[rookie1ja]

Masters of Logic Puzzles III (stamps) - Back to the Logic Puzzles
Try this. The Grand Master takes a set of 8 stamps, 4 red and 4 green, known to the logicians, and loosely affixes two to the forehead of each logician so that each logician can see all the other stamps except those 2 in the Grand Master's pocket and the two on his own forehead. He asks them in turn if they know the colors of their own stamps:
A: "No."
B: "No."
C: "No."
A: "No."
B: "Yes."
What color stamps does B have?

Spoiler for Solution:

Masters of Logic Puzzles III. (stamps) - solution
B says: "Suppose I have red-red. A would have said on her second turn: 'I see that B has red-red. If I also have red-red, then all four reds would be used, and C would have realized that she had green-green. But C didn't, so I don't have red-red. Suppose I have green-green. In that case, C would have realized that if she had red-red, I would have seen four reds and I would have answered that I had green-green on my first turn. On the other hand, if she also has green-green [we assume that A can see C; this line is only for completeness], then B would have seen four greens and she would have answered that she had two reds. So C would have realized that, if I have green-green and B has red-red, and if neither of us answered on our first turn, then she must have green-red.
"'But she didn't. So I can't have green-green either, and if I can't have green-green or red-red, then I must have green-red.'
So B continues:
"But she (A) didn't say that she had green-red, so the supposition that I have red-red must be wrong. And as my logic applies to green-green as well, then I must have green-red."
So B had green-red, and we don't know the distribution of the others certainly.
(Actually, it is possible to take the last step first, and deduce that the person who answered YES must have a solution which would work if the greens and reds were switched -- red-green.)

Spoiler for old wording:

Try this. The grand master takes a set of 8 stamps, 4 red and 4 green, known to the logicians, and loosely affixes two to the forehead of each logician so that each logician can see all the other stamps except those 2 in the moderator's pocket and the two on her own head. He asks them in turn if they know the colors of their own stamps:
A: "No."
B: "No."
C: "No."
A: "No."
B: "Yes."
What are the colors of her stamps, and what is the situation?

[novellabelle]

There is no specification of the two stamps distributed to each person being the same color.

[PookaDot]

That doesn't have to stipulated. If you draw out all the possibilities, this is the only stamp distribution in which one of the three would know without all three knowing. It takes a bit but it's worth it.

[DarkSpin21]

or you can think that the answer would not be able to be determined between red-red and green-green therefore must be red-green

[coolastro1016]

she can as long as the other 2 ladies had 2 of the same colors on there heads and if they had the same colors. So if Lady a and c both had double red then b could say for sure that she had 2 green because all 4 red would be exposed. This is the only way because of the person holding 2 in his hand. If the 2 other ladies have red-Green that leaves 2 left of each color and so the hand can have green green or red red or red green but it's impossable to tell. You would need to know whats in the hand to answer.

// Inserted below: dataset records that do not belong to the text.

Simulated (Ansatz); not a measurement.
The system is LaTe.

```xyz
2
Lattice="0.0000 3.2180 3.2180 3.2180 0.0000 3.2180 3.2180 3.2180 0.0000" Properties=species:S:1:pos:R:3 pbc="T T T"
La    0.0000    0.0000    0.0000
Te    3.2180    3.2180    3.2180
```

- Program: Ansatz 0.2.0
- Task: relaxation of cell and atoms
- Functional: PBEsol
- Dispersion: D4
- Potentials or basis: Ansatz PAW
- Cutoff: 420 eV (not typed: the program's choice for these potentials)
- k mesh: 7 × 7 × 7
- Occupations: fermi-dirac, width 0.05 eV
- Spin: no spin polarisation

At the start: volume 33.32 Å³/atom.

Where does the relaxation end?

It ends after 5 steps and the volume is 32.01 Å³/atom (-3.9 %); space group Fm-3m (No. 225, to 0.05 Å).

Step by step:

we need to know the stamps on the other 2 ladies heads.

[anuraag]

the only possibility is red and green on each

[bkaps44]

we don't need to know the stamps on the other ladies heads. the key here is that it took 'B' a second turn to realize the answer. if both other ladies had the same color, she would've known the answer immediately. since she was able to deduce the colors of the stamps on her head, this is the only situation where she could've done so.

A goes first (with either red-red or green-green) - sees a situation she cannot solve.

B goes next, sees A (with RR or GG) and MUST then see C (with the opposite of A). B cannot know for sure her own stamps.

C goes, sees A (RR or GG) and B (unknown). Since C does not answer, we can infer that B does not have the same color as A. B realizes this, and now knows that since neither A nor C stated their own colors, B must have one of each. B then answers the next time around.

[dsu]

Only for those who haven't figured it out completely yet:

If two or three persons have one of each color (RG), then nobody can say one's own color in any number of tries.

If two people have both same-colored stamps on their head (RR RR or GG GG), the third will have the answer instantly.

Only if one has same-colored and another the opposite but same-colored stamps (RR and GG) on their head can the third person (with different colored or RG) have the answer on her second try.

[Slick_Rick9009]

Quote

Only for those who haven't figured it out completely yet:

If two or three persons have one of each color (RG), then nobody can say one's own color in any number of tries.

If two people have both same-colored stamps on their head (RR RR or GG GG), the third will have the answer instantly.

Only if one has same-colored and another the opposite but same-colored stamps (RR and GG) on their head can the third person (with different colored or RG) have the answer on her second try.

What you said is exaactly how we know that that isn't the case. She DID know the answer and that is how you figure out how she knew.

[Stickguy999]

...umm what? didnt quite understand that one